Re: Project: 3867 (Run 1685, Clone 0, Gen 3) Early Unit End

Posted: Sun Jun 19, 2011 12:12 am
by GreyWhiskers
How did you shut the v7 FAHControl GUI? Did you "carefully" pause the slots, then exit the GUI?

Anecdotally, I've been reporting on an instance where I got similar results when I "carefully" paused the core, then exited the GUI on a Project: 3866 prior to reboot. But, I had two reboots of the WU that I picked up next, Project: 3865 (Run 9337, Clone 0, Gen 1); I just let Windows do its crude termination - and the client/core a6 picked up the WU from its checkpoint and proceeded normally.

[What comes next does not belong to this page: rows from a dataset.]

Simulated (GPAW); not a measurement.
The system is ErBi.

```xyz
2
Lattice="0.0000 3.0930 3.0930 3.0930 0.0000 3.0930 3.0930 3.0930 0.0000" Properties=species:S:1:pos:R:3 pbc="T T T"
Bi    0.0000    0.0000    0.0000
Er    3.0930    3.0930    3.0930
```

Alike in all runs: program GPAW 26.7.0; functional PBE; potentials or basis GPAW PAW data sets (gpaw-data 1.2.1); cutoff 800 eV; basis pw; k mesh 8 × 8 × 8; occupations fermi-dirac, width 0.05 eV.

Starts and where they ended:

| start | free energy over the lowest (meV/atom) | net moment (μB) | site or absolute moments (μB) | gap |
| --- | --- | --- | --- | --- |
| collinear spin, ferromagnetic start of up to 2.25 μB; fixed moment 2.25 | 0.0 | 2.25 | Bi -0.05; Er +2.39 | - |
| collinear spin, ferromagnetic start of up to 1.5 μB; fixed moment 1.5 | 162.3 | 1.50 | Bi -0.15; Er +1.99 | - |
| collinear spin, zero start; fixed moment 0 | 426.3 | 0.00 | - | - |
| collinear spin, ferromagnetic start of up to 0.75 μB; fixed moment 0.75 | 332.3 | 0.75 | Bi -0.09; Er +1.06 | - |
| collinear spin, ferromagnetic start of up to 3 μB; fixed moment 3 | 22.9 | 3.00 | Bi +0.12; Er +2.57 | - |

This may or may not be the issue, but "pulling the plug" seemed to be better than careful shutdown. :eo

See thread Re: Project: 3866 (Run 2597, Clone 0, Gen 0)

Re: Project: 3867 (Run 1685, Clone 0, Gen 3) Early Unit End

Posted: Sun Jun 19, 2011 2:19 am
by karlinhigh
Well, this is version 6.23, not 7. I just haven't set one of those up yet. But thanks for the advice; I'll keep that in mind once I upgrade.

Re: Project: 3867 (Run 1685, Clone 0, Gen 3) Early Unit End

Posted: Sun Jun 19, 2011 3:06 am
by bruce
GreyWhiskers wrote:Anecdotally, I've been reporting on an instance where I got similar results when I "carefully" paused the core, then exited the GUI on a Project: 3866 prior to reboot. But, I had two reboots of the WU that I picked up next, Project: 3865 (Run 9337, Clone 0, Gen 1); I just let Windows do its crude termination - and the client/core a6 picked up the WU from its checkpoint and proceeded normally.

This may or may not be the issue, but "pulling the plug" seemed to be better than careful shutdown. :eo
Shutting down a couple of times can lead to anecdotal conclusions that may be right and may be wrong (based on the extremely small sample size). I think it's fair to say that nobody yet knows why core A6 restarts sometimes and fails other times. Development is working on isolating and fixing the bug so I'm confident that we'll see a new version of Core_a6 one of these days.
karlinhigh wrote:Well, this is version 6.23, not 7. I just haven't set one of those up yet. But thanks for the advice; I'll keep that in mind once I upgrade.
Both clients are running the same Core A6 so there's no obvious reason for the problem to be different.

Re: Project: 3867 (Run 1685, Clone 0, Gen 3) Early Unit End

Posted: Mon Jun 20, 2011 1:59 am
by mrshirts
Thanks very much for all this information. Most of the WU are returning just fine, but there are a small but nonnegligible fraction that are having these unexplained crashes. We're still in the process of trying to replicate and fix this bug -- it's one of those horrible bugs where when you even put add a breakpoint in the debugger, the location of the crash changes -- this suggest a rare memory error, but it's not being picked up by Valgrind. So it's been very trial and error! These extra reports are very useful!

The biggest reason we are not just pulling everything back to at least advanced is that is project is for the F@H entry in a drug design challenge competition (http://sampl.eyesopen.com/). The deadline was recently extended to June 30th, so we're trying to push through what we can by then; at which case, we will be pulling back to advanced until we are sure we have the bug licked. It's been a really big challenge to try to decide whether to pull back because of the faulty WU, and sacrifice having enough data to show for the challenge, or to get the user base worried! I'll be monitoring the forums to try to strike the best balance! Thanks for all your patience with this, and please post any other details you can manage to find.

Re: Project: 3867 (Run 1685, Clone 0, Gen 3) Early Unit End

Posted: Mon Jun 20, 2011 2:33 am
by karlinhigh
Fold on, mrshirts. I can live with these issues, and I'm running -advmethods anyway.